PAINTER: We’re also forgetting the cultural context of all this: that Obama was operating as a black man among a whole bunch of white guys. They were middle Americans whose gut sense was distrust—not being comfortable with him, not wanting to go along with him. There was a lot of static going on. He had to prove that he wasn’t a communist. That’s part of the reason, I’m guessing, that he didn’t move further left against the banks and kept on the side, really, of the Republican financial establishment.
JAFFE: I agree with John that you need an outside force. But in this case, the outside force voluntarily demobilized: After the stimulus was approved, the labor movement refused to push on the things they wanted. Everybody went along with Obama’s idea that “now we pivot to health care,” even though unemployment was still at 10 percent. Nobody was willing to push him, largely because the left was just coming out of eight years of PTSD over George W. Bush.
SULLIVAN: He won reelection easily. All these arguments about his first term: How did he win reelection so convincingly, if he got things so wrong?
You’re saying that it didn’t matter that he didn’t mobilize grassroots support?
SULLIVAN: If he’d moved left in that first term, he wouldn’t have won reelection.
JAFFE: I think it depends what we’re defining as “left.”
GORDON-REED: He didn’t have to go very far to be too left for some people. For the first black president, there were all kinds of psychic things going on that just don’t apply for a “regular” person. He couldn’t have gone too far left and won.
PAINTER: This is the only place I’m sort of separating myself from John. Because you, John, are thinking of this context without the racial dynamics that played a big part in narrowing his room to maneuver.
SULLIVAN: He won more white voters in 2012 than Hillary Clinton just did, OK? He was always popular with white people in the Midwest. This whole racial thing is just so myopic.
GORDON-REED: No, it’s not myopic. We’re talking about his responses to things. We’re talking about why an individual maneuvers in a particular way. If you are an African American person and you are in this setting, you can’t maneuver like a white person. Sure, there are white people who like him—that’s not the question. The question is, why did he act in a particular way?
SULLIVAN: What should he have done otherwise and didn’t because he’s black?
It sounds to me like you’re all reaching a similar conclusion from different directions. You all agree that Obama didn’t move left. Andrew’s just saying that he didn’t need to, because he already had the support he needed among white voters.
SULLIVAN: They keep saying that because he’s black he couldn’t move left.
PAINTER: Andrew, that is so gross, in the sense of using such a big club. You’re not hearing what we’re saying in terms of context, psychology, and culture. It’s not a toggle switch of racism, or “because he’s black.” It’s because of the fine-grained nature of our society. What he could accomplish changed month by month, week by week, congressman by congressman, senator by senator. What I’m trying to say is that there’s more going into this than just the policy and the politics.

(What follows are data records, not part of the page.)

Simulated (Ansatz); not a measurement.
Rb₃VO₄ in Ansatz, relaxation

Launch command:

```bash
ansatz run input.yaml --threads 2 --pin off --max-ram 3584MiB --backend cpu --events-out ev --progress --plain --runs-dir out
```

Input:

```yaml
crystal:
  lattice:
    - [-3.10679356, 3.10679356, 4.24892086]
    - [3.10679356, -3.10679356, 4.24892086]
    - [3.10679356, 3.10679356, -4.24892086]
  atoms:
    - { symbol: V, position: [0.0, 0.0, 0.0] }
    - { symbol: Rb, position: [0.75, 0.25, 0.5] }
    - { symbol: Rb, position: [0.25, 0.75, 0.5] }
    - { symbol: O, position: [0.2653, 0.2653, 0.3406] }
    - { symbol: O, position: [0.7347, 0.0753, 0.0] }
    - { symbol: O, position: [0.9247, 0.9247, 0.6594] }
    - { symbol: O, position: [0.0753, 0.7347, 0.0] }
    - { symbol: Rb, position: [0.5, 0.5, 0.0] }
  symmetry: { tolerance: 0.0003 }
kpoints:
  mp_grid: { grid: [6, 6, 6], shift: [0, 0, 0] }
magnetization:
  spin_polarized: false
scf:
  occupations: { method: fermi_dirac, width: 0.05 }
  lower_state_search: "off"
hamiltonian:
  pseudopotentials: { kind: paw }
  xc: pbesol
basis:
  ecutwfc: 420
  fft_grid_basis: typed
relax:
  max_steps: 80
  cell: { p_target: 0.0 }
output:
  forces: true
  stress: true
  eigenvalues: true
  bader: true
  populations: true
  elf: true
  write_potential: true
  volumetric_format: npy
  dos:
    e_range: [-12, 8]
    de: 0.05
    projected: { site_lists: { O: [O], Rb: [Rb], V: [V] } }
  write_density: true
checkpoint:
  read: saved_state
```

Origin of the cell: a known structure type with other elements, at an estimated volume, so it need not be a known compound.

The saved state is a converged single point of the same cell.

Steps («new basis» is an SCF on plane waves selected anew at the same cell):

JUDIS: I agree. At the time, there was always the Jesse Jackson comparison—that if Obama wanted to succeed, he couldn’t sound like Jesse Jackson, he couldn’t raise hell. But I think there were two other factors that played into that. First was the financial crisis: Tim Geithner and Larry Summers argued that they couldn’t do something that would create a crisis of confidence among the banking industry and Wall Street. And second was that based on Obama’s experience as a state legislator in Illinois, he had this idea that he could pull off a bipartisan compromise. Those are really the two big reasons, leaving aside race, why he took a very cautious course of action that first year.
JAFFE: And there was almost no one within his party who was willing to break ranks with him. Nobody was pulling left.
III. His Biggest Success
Let’s broaden out beyond politics and talk about what he achieved as president. I’d like to hear from each of you what you consider to be his single biggest accomplishment that will outlast the Trump era. What will history look back on as his greatest achievement?
JUDIS: What will outlast Trump? We just threw everything out! [Laughter]
Well, that’s really the question now: What did he do that’s going to survive?
JAFFE: That’s such a hard question. After Trump, I think we’re going to look back at Obama and be like, “Oh, this was such a decent human being in the White House.”
GORDON-REED: And no scandals.
JAFFE: Right! Even the people who are the angriest at Obama post pictures of him and his family on Facebook and go: “Look at how great they are.”
GORDON-REED: Well, maybe not the angriest.
JAFFE: OK, true. But if Hillary Clinton was going to be president in January, I would have come in here and been really critical of the Affordable Care Act. In a few months, though, I’m going to have no health insurance instead of crappy health insurance. It all looks very different now. I don’t know what’s going to last.
PAINTER: I agree with you that it’s going to be mostly nostalgia, because the Republicans want to dismantle everything that Obama did. As you say, what we will remember is an upstanding family, a clean-living family, a rather liberal administration, as well as ethical and honest. It will look like the good old days.
GORDON-REED: Also the fact that he got elected. It was a particular moment.
PAINTER: And reelected! We can feel good about ourselves.
GORDON-REED: We can feel very good about it. America crossed a particular marker there. I think that will be important. Along with his intelligence, his spirit.
Andrew, this is something that you’ve written about. You have called Obama a “living, walking example of American exceptionalism”—just the fact of his election, and the way he’s conducted himself. Do you see that as the thing that will most endure? Or do you see other things he’s accomplished that will be a significant part of his legacy?
SULLIVAN: Look, we just elected someone, and we have no idea what this person is going to do in office. He has supreme total personal power for the indefinite future. He’s destroyed the Republican Party and created what looks like a neofascist party in its place. But I would put a bet that a lot may last that people are currently dismissing. Let’s just take three examples:
First, of all the things Obama achieved, saving the global economy from a second Great Depression is a huge achievement that will outlast Trump. Second, redirecting American foreign policy away from neoconservative, global interventionism will actually be entrenched by Trump. That is one of the key reasons he was elected in the first place, and that huge shift in global power is something that will last. And third, Obamacare. Republicans are saying they’re going to repeal it. Well there are 13 million people, including me, on Obamacare. I’m extremely happy with my Obamacare.
JAFFE: [Laughs] I’m not.
SULLIVAN: The question is: Can they throw 13 million people off health care and face no massive political problem? The thing that’s happened is that the dog has caught the car. They now have to do what they said they were going to do, and the consequences of doing that would be quite extraordinary.
So those are three rather huge things that could well outlast Trump. Sure, there are things Trump can throw out. He can eliminate every single action on climate change that Obama was able to do through the executive branch. But that doesn’t mean that Trump can abolish the fact that climate change is happening. At some point, reality will intrude.
JAFFE: When Washington, D.C. is under water.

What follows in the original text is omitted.